Look at relics right now, notably the ones that alter costs or cast time by a significant degree. None of those stay the same because they absolutely can’t without remaining exceptionally powerful or outright BiS. Idol of Brutality literally lasts until I get the Black Temple Mangle-proc idol, despite the fact it gets changed from reduced Rage cost to increased damage.

Vanilla itemization was, frankly, junky and ill-conceived. Developers had to learn rather quickly that by giving too good of a bonus or effect or whatever, they risked everything else becoming default obsolete. Regardless, the silliness of Vanilla itemization didn’t continue for long through TBC and by Wrath it was nearly entirely eliminated. Trinkets continued to be fantastic and hard to give up sometimes, but there were always an abundance of excellent options, and tying most trinkets to secondary stat ratings (which had definitive limits), they placed necessary shelf-lives on them.

Hardly anything unique about everyone wearing the same clown-suit. Paladins aren’t exactly looking very unique in Classic with their green shoulders, teal robe (either the 5man or AQ40 variety), and some kind of cloth hat (turban, pimp hat, or biretta). Really it comes down to whether you’re rocking a Lok’amir or a giant scarab-themed baby rattle.

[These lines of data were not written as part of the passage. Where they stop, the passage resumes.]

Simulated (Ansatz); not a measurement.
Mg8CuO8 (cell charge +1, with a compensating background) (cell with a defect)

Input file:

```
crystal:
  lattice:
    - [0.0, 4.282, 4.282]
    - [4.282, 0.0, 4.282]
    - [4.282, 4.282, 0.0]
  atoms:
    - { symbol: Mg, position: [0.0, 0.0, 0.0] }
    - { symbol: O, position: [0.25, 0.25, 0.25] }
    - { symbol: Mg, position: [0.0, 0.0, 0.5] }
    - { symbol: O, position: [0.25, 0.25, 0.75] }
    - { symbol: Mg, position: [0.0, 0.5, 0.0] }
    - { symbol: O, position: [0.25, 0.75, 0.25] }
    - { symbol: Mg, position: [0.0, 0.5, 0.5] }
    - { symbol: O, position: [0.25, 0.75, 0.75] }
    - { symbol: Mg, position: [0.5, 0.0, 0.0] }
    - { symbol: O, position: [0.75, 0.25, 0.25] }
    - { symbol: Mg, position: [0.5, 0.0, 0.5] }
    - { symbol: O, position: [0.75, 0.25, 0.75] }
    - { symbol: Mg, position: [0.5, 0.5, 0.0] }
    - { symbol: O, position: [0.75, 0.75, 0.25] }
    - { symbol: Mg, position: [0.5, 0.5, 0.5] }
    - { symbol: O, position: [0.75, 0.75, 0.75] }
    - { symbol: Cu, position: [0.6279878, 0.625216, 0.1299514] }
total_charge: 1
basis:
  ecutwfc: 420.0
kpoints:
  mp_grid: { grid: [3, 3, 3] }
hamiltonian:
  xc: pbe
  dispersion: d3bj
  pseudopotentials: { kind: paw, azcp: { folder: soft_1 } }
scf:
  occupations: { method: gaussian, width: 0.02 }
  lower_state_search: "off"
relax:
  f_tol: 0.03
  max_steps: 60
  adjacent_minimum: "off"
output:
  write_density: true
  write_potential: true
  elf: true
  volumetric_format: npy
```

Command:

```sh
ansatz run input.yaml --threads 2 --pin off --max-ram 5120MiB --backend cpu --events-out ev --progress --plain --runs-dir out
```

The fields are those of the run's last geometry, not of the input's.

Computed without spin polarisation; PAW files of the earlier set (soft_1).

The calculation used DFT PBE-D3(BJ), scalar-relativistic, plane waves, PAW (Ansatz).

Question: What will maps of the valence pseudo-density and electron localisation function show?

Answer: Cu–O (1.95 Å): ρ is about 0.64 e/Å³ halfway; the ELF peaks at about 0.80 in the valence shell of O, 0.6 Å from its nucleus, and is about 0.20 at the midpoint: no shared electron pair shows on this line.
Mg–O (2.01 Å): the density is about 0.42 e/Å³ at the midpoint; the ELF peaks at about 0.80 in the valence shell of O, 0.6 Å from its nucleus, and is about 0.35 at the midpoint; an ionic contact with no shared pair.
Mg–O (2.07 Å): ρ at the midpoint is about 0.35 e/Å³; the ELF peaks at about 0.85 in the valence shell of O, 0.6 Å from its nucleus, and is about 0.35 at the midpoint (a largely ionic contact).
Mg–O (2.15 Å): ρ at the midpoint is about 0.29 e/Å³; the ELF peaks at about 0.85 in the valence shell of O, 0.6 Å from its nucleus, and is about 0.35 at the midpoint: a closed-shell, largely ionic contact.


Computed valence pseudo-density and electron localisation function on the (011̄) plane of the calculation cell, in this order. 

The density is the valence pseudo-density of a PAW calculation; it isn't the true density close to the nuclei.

Plus, most of the meta-setting/breaking gear comes in the form of a trinket, something no one can see. The guy rocking DFT and Jom Gabbar looks exactly the same as the guy rocking HoJ and Royal Seal.

1 Like

IT is easy if you do your home work. If you don’t, then yeah, you probably will struggle a bit.

One good raid leader can carry some of the worst players in the game. I’m not sure who you’re talking about when you say you’re watching people fail, but chances are you’re not presenting the actual context of what you’re viewing.

The game is hard for egotistical guild leaders/raid leaders, who don’t really put the effort in to learn the things they need to know and have poor communication skills. But it’s still easier than LFR in retail for anyone who puts minimal effort in.

This specifically is more about mega servers than anything, and how massive amounts of the population farm end game.

What I mean by that is you look at a piece of gear and how it looks on someone and you KNOW what the piece of gear is. That’s almost impossible in retail even before transmog because they re-use armor tiers constantly and only re-color a lot of them.

You can tell how far someone gets in raid tiers by looking at armor, thats not really a thing in retail and hasn’t been forever cause everyone looks the same.

I mean that wasn’t expressly true. A few tiers had very similar looks (the ICC tier for Rogues, the Ulduar tier for Druids), but in Cata everything had rather vivid color differences between the sets. In TBC there was either PvP or PvE sets, but very few people were rocking one or the other in the opposite role.

Once xmog came out, sure, all bets were off, but by then we had already seen the rise (and fall) of GearScore and other rating/achievement style grading addons. Also, you’re talking to a Druid, who finally got updated colors on his Bear/Cat form when we got a barbershop option based on our main character’s hair color. I’ve never looked like anything and it took until Legion before we finally got anything neat.

“But muh progressive visuals” will forever fall on deaf ears.

/shrug

Mythic gear (and prior Heroic gear) often received unique models and twists on the gear that existed. PvP gear was separated from PvE gear. But also, sometimes the models just look like utter garbage and don’t fit together well. The reason we got all the semi-drab looking metal/leather looks in Northrend is because everyone, and I mean everyone, whined and joked about the clown-suit nonsense.

Plus, having “walking about town” outfits has been a thing since Vanilla. Even before xmog became a thing I had some items I just enjoyed the look of and felt they were rare enough to not want to get rid of, like my first Draconic Maul.

But none of this really has anything to do with the problems of difficult raid encounters, progression, stat management, etc.

It’ll be easy for those top private server speedrunning guilds that have seen the content a million times before. But for pugs and guilds that never cleared Classic Naxx before I reckon it could be a challenge. I am concerned some of the raid groups I have played with will ever see Kel’Thuzad, even if they give us 6 months before TBC is launched. Though I suppose that’s Classic for you.

they were never intended to emulate action combat games. especially not tab-target MMOs. There are plenty of memorable easy fights in WoW. Like Mr Smite.

want the game to be hard? raid with out buffs and boss mods. True classic experience right there.

2 Likes

300-400 wipes per mythic boss in WoW expansions. Youre not going to see that in Classic.

1 Like

No but if guilds had 15 years to perfect strats and addons you wouldn’t see the 300-400 wipes again either.